II. Whether Luster received ineffective assistance of counsel.
¶ 21. Next, Luster argues that his trial counsel was constitutionally ineffective under the Sixth and Fourteenth Amendments, because (1) counsel did not object to jury instruction S-l as nonconforming to the charge as set out in the indictment, and (2) counsel did not ask the trial court to instruct the jury that the codefendants’ testimony should be viewed with great caution and suspicion.
¶ 22. To prove ineffective assistance of counsel, Luster must prove that (1) his counsel’s performance was deficient, and (2) this deficiency prejudiced his defense. Strickland v. Washington, 466 U.S. 668, 687, 104 S.Ct. 2052, 80 L.Ed.2d 674 (1984). The burden of proof rests with Luster to show both prongs. McQuarter v. State, 574 So.2d 685, 687 (Miss.1990). *642Under Strickland, there is a strong presumption that counsel’s performance falls within the range of reasonable professional assistance. Strickland, 466 U.S. at 689, 104 S.Ct. 2052. To overcome this presumption, Luster “must show that there is a reasonable probability that, but for the counsel’s unprofessional errors, the result of the proceeding would have been different.” Id. at 694,104 S.Ct. 2052.

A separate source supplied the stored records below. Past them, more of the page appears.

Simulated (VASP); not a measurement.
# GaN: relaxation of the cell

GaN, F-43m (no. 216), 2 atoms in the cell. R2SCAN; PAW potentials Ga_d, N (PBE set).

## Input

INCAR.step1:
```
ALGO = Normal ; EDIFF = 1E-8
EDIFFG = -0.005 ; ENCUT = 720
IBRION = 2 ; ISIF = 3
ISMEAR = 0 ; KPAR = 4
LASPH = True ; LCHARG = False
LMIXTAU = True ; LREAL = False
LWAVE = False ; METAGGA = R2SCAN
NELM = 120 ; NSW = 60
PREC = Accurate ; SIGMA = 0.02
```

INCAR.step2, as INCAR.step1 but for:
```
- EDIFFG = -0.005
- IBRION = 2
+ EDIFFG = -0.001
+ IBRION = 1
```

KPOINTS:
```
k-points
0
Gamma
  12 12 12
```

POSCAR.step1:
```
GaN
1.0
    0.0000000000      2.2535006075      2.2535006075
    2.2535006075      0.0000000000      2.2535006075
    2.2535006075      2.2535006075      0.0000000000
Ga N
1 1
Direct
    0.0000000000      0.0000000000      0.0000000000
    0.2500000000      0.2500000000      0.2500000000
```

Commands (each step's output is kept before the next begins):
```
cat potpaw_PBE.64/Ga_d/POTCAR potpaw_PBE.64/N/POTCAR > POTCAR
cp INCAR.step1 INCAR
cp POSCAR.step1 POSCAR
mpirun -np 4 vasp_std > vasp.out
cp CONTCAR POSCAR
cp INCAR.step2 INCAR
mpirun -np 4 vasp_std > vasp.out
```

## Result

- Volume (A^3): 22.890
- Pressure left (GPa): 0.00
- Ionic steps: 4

¶ 23. The merits of a claim of ineffective assistance of counsel brought on direct appeal should be addressed only when “(1) the record affirmatively show[s] ineffectiveness of constitutional dimensions, or (2) the parties stipulate that the record is adequate to allow the appellate court to make the finding without consideration of the findings of fact of the trial judge.” Colenburg v. State, 735 So.2d 1099, 1101 (¶ 5) (Miss.Ct.App.1999). The supreme court has held:
The question presented ... is not whether trial counsel was or was not ineffective but whether the trial judge, as a matter of law, had a duty to declare a mistrial or to order a new trial[ ] sua sponte on the basis of trial counsel’s performance. “Inadequacy of counsel” refers to representation that is so lacking in competence that the trial judge has the duty to correct it so as to prevent a mockery of justice. Parham v. State, 229 So.2d 582, 583 (Miss.1969).
Id. at 1102 (¶8). If this Court does not reverse on other grounds and is unable to conclude that the defendant received ineffective assistance of counsel, it should affirm “without prejudice to the defendant’s right to raise the ineffective assistance of counsel issue via appropriate post-conviction proceedings.” Id. at 1101 (¶ 5). Review of an ineffective-assistance-of-counsel claim on direct appeal is “confined strictly to the record.” Id. at 1102 (¶ 6).
¶24. Here, we have thoroughly reviewed the record, and we do not find that the record affirmatively shows ineffectiveness of constitutional dimensions. Further, the parties have not stipulated that the record is adequate to allow the appellate court to make the finding without consideration of the findings of fact of the trial judge. Therefore, we affirm as to the issue of ineffective assistance of counsel without prejudice to Luster’s right to raise the ineffective-assistance-of-counsel issue in post-conviction proceedings.
III. Whether the trial court committed plain error when it gave jury instruction S-l.
¶ 25. Luster argues that the trial court committed plain error when it granted jury instruction S-l. Luster contends that this allowed the jury to convict Luster on an element of the offense not charged in the indictment.
¶ 26. The plain-error doctrine requires an appellant to show that there was an error in the trial court that resulted in a “manifest miscarriage of justice.” Blunt v. State, 55 So.3d 207, 211 (¶ 16) (Miss.Ct.App.2011). The plain-error doctrine only applies when the error complained of affects a defendant’s fundamental right. Id. Luster asserts that his fundamental right of due process of law under the Sixth and Fourteenth Amendments of the U.S. Constitution was infringed upon.
¶ 27. The indictment and instruction S-1 both defined murder as provided in section 97 — 3—19(l)(a). The indictment read “that James Luster, Frederick Hunt, and Gerald Davis[,] ... on or about March 6, 2012, acting in concert, one with the other, did knowingly, intentionally ... and of their malice aforethought, kill and murder one Carlos Wright.” Instruction S-l provided that if the jury found from the evi*643dence beyond a reasonable double that “James Luster, either by himself or acting in concert with another or others,” murdered Moe, Luster must be found guilty of murder.
¶ 28. The addition of the language “either by himself’ did not change the elements that must be proven for the jury to find Luster guilty of murder. Therefore, we find no merit to this issue.
¶ 29. THE JUDGMENT OF THE ADAMS COUNTY CIRCUIT COURT OF CONVICTION OF MURDER AND SENTENCE OF LIFE IN THE CUSTODY OF THE MISSISSIPPI DEPARTMENT OF CORRECTIONS IS AFFIRMED. ALL COSTS OF THIS APPEAL ARE ASSESSED TO ADAMS COUNTY.
LEE, C.J., IRVING, P.J., BARNES, ISHEE, ROBERTS, CARLTON, MAXWELL, FAIR AND JAMES, JJ., CONCUR.